Outgoing Redwood City mayor reflects on region’s housing crunch

Redwood City has not been immune to California’s housing crunch.

Zillow pegs the city’s median rent at more than twice the national median. A 2019 survey found it had the largest unsheltered homeless population of any city in San Mateo County. The federal government would consider a family of four in the city making $129,150 to be low-income – and eligible for certain kinds of housing assistance.

Councilmember Ian Bain, who passed the mayoral title to Diane Howard on Dec. 9 after finishing a two-year term as the city’s top government official, doesn’t have to imagine what it’s like to struggle to afford Bay Area housing.
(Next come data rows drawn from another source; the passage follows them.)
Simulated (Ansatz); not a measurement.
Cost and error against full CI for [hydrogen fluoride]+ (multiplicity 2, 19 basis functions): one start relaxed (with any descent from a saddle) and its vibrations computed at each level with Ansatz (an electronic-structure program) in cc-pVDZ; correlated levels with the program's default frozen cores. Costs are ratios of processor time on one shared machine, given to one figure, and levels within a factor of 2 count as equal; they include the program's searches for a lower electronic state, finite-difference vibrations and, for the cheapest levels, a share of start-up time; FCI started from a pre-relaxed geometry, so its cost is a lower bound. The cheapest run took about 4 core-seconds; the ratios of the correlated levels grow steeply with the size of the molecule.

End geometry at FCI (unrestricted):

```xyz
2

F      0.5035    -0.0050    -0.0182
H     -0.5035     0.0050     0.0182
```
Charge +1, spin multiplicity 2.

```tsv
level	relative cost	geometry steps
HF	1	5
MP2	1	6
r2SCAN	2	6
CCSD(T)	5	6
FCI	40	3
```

Bain, 52, spent portions of his formative years in Berkeley, Palo Alto and Redwood City. He said his family at times couldn’t afford their rent – and ended up moving into motels or sleeping in their cars when they had nowhere else to go. Bain remembers looking for dark places to park the car so as not to arouse the suspicions of neighbors and police.

“Those experiences are burned into my brain and make me part of who I am today,” he said. “I’m always concerned about the impact on our residents of all income levels, particularly those who are low income. How are the policies we’re making affecting them in the short and long term?”


In recent years, Redwood City leaders have taken steps attempting to alleviate pressure on the city’s housing market and to help people to find and keep housing.

Among other policies, the city requires real estate developers to build income-restricted housing units in market-rate developments and in some cases requires landlords to pay displaced tenants relocation assistance. This fall, city officials approved an urgency ordinance capping rent increases and setting new requirements for just-cause evictions.

But there are still other housing challenges to face. In early December, crews cleared out a homeless encampment in the city. Businesses and residents have also raised concerns about people living in RVs in Redwood City neighborhoods.

Bain said the region’s housing crisis is too large for cities to fix on their own.

He’s called on the Bay Area’s nine counties to scrap two regional bodies – the Association of Bay Area Governments and the Metropolitan Transportation Commission — in favor of a new regional body comprised of 45 of the Bay Area’s county supervisors.

“People think the city has a lot more power than we do – and the power that we do have is only within our city limits,” he said. “So there are a lot of things that we do that impact neighboring cities and vice versa.”

Bain, who was first elected to the City Council in 2003, terms out at the end of 2020.